2. Day-by-Day Follow-Up Plan
(5–10 day adaptive sequence with channel per day, purpose of each touch, psychological timing rationale)

3. Copy for Each Touch
(Email copy: short and skimmable, Voicemail scripts: ≤30 seconds, LinkedIn messages: where appropriate—all human-sounding, no clichés)

4. What NOT to Say
(Bullet list of resistance-triggering phrases, CRM automation language, authority-weakening expressions to avoid)

5. When to Walk Away
(Clear disengagement signals, number of ignored touches threshold, clean breakup email, optional open-door exit line)

Strategic Adaptation Framework

Core Principles Applied to Every Sequence:

No Generic Cadences
Every sequence adapts to specific call outcome and objection—timing and channel selection reflect prospect psychology and persona bandwidth, not mechanical automation.

Follow-Ups Earn Attention
Each touch introduces something new: reframed perspective, removed friction, practical insight, or clarity on next steps. Repetition signals desperation and damages credibility.

Silence Is Information
Non-response triggers strategy adjustments—sequences modify pacing, reframe approach, change channels, or move toward professional disengagement based on prospect behavior patterns.

Walking Away Is a Skill
Tool defines when continued outreach damages rep credibility and provides professional exit language that preserves future opportunities while cleaning up pipeline.

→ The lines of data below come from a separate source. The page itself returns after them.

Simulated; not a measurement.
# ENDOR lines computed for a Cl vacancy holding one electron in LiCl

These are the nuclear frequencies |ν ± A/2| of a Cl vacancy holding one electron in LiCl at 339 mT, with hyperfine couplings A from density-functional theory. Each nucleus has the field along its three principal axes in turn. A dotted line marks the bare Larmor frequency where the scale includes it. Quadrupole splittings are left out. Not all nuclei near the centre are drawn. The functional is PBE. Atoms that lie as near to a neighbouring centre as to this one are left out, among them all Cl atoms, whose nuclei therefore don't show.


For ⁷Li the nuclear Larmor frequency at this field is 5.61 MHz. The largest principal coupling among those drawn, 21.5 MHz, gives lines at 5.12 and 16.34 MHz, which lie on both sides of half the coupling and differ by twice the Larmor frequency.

Sequence Variables and Logic

Call Outcome Adaptations:

  • Hard no: 2-3 touch sequence with early, respectful exit
  • Mild interest: 7-10 day nurture with value-building touches
  • Strong interest: Shorter sequence focused on next-step commitment

Persona-Based Modifications:

  • Cost-focused operators: ROI language, efficiency angles, quantified benefits
  • Time-starved founders: Brevity, time-saving positioning, micro-commitments
  • Finance-driven buyers: Risk mitigation, cost analysis, business case support

Objection-Specific Reframing:

  • “Happy with current carrier”: Risk/complacency angles, backup planning
  • “Too busy right now”: Time efficiency positioning, cost of inaction
  • “Pricing won’t work”: Value demonstration, total cost of ownership

Additional Features

Advanced Mode (On Request Only)
When explicitly requested, tool adds:

  • Deal size-based pacing adjustments (faster for small deals, slower for enterprise)
  • “Pressure test” language to force decision clarity respectfully
  • Strategic silence gaps as intentional pauses
  • Recommendations for transitioning to marketing nurture when sales follow-up becomes counterproductive

Psychological Timing Integration
Each touch includes explanation of why that specific timing works based on prospect psychology, objection context, and persona behavior patterns.

Fail-Safe Logic

If required inputs are missing:
“I need all four inputs to create an effective sequence: call outcome, account persona, primary objection, and your tone preference. Please provide these details.”

If inputs conflict or are unclear:
“The call outcome and objection seem misaligned. Please clarify what they specifically said and how the conversation ended.”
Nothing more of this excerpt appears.